(Corrects to $47 billion from $47 million, the remittances’ figure in paragraph 9)
By Valentine Hilaire
MEXICO CITY (Reuters) -Mexico’s Femsa, which controls one of the world’s largest Coca-Cola bottlers and a sprawling chain of Oxxo convenience stores, plans to wrap up a series of asset sales next year aimed at reducing debt, a company executive said.
The company this year sold its stakes in Dutch brewer Heineken and U.S. wholesaler Jetro Restaurant Depot. The businesses that remain to be unloaded represent about 10% of the company’s initial divestment plan to refocus on core businesses, Femsa’s head of investor relations Juan Fonseca told Reuters in an interview on Thursday.

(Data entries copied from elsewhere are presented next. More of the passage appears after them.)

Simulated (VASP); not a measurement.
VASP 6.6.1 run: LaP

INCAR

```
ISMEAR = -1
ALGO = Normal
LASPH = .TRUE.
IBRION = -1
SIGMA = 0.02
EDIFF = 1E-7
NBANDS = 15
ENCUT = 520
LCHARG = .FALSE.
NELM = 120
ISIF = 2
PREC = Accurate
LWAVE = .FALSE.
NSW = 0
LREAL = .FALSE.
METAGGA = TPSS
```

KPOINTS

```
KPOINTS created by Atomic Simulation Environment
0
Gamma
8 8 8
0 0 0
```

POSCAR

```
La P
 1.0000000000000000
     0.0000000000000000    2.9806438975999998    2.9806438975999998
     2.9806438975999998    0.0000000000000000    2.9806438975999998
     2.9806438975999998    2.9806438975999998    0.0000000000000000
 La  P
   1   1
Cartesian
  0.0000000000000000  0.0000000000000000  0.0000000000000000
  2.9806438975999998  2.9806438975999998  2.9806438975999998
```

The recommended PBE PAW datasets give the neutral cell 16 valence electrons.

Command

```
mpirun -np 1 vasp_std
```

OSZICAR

Some warehousing operations as well as distribution, logistics and refrigeration businesses no longer fit into Femsa’s strategy and may be sold, Fonseca said.
Femsa’s shares have surged more than 40% this year after shedding 4.8% in 2022. Asset sales in 2023 have raised more than $7 billion.
Other Mexican companies have also moved to simplify their structure, by spinning off some businesses, such as broadcaster Televisa and conglomerate Alfa, although their shares have failed to respond as positively.
Femsa, which last year acquired Swiss kiosk operator Valora for $1.15 billion, plans to concentrate on its retail, bottling and financial technology (fintech) operations.
Femsa is capitalizing on the ubiquity of its Oxxo stores by promoting fintech services in them, such as digital accounts and debit cards, Fonseca said.
The company’s fintech business, called Spin, is set to reach 10 million clients by 2024 from about 8.8 million now, he said.
Another potential strategy for Spin could involve channeling Mexicans’ remittances from abroad, which hit $47 billion between January and September, through Spin’s accounts, Fonseca said.
Femsa posted a 9% drop in third-quarter net profit, citing the impact of strength in the Mexican peso, which Fonseca said could be offset in the near term by hedging.
Rising raw material and labor costs, prompted by yearly Mexican wage increases mandated by the government, are the two biggest challenges for Femsa’s growth, he said.
Femsa’s scale has allowed it to automate some processes, and it is looking for ways to cut energy costs, he said.